Indian Express, 16th Oct 2012
A single financial regulator, rather than sectoral ones, is what India needs
The Union cabinet recently approved two bills expanding the powers of relatively small financial sector regulators. The PFRDA bill and the FCRA Amendment bill, if passed by Parliament, would give statutory powers and greater teeth to the pensions regulator and the commodity futures regulator. Though this may appear to be a reformist move in the current context, it could create difficulties for longer term financial sector regulatory reform.
These two bills were first proposed before the government set up a slew of expert groups to examine financial regulation in India. Almost all these committees suggested that all non-banking financial regulation, at least, be brought under a single regulator. They argued from Indian and international experience that it is becoming increasingly difficult to effectively regulate modern financial firms through a sectoral approach.
It seems unlikely that the cabinet is turning down these expert recommendations, including those from a group chaired by its present chief economic advisor, Raghuram Rajan. It is more likely that in its attempt to fast-track reforms, it has approved all the financial sector and economy bills that had been placed in limbo, without re-examining them carefully in this post-global-crisis world.

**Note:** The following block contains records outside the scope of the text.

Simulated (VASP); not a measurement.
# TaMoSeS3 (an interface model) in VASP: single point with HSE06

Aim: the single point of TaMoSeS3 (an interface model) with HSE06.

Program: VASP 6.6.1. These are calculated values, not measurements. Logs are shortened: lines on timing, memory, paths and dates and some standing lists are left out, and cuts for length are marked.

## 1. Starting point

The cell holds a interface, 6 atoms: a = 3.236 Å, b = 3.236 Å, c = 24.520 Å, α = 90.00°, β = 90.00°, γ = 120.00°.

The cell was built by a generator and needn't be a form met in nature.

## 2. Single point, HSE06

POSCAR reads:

The expert groups, including the Mistry, Rajan, Aziz and Sinha committees, have examined the role and function of various regulators and suggested that they be modified to remove the various conflicts of interest, regulatory overlaps and gaps that plague the system today. They also raise questions about economies of scale in the regulation of organised financial trading. At present, regulatory functions on organised financial trading are spread across SEBI, RBI and the Forward Markets Commission (FMC). This separation between multiple regulators has forced an inefficient partitioning within private firms too: for example, a brokerage firm operating on the stock market where it faces SEBI regulation is forced to create a separate subsidiary to trade on commodity futures markets with FMC regulation and a separate subsidiary to be a primary dealer, which involves an engagement with the RBI.
Given the nature of organised financial trading, there could be economies of scale and scope for both government and the private sector through unification of regulation of organised financial trading. This requires pulling together the functions related to the bond and currency market from the RBI, functions related to the stock market from SEBI and functions related to commodity futures markets from the FMC, and merging these into a single agency.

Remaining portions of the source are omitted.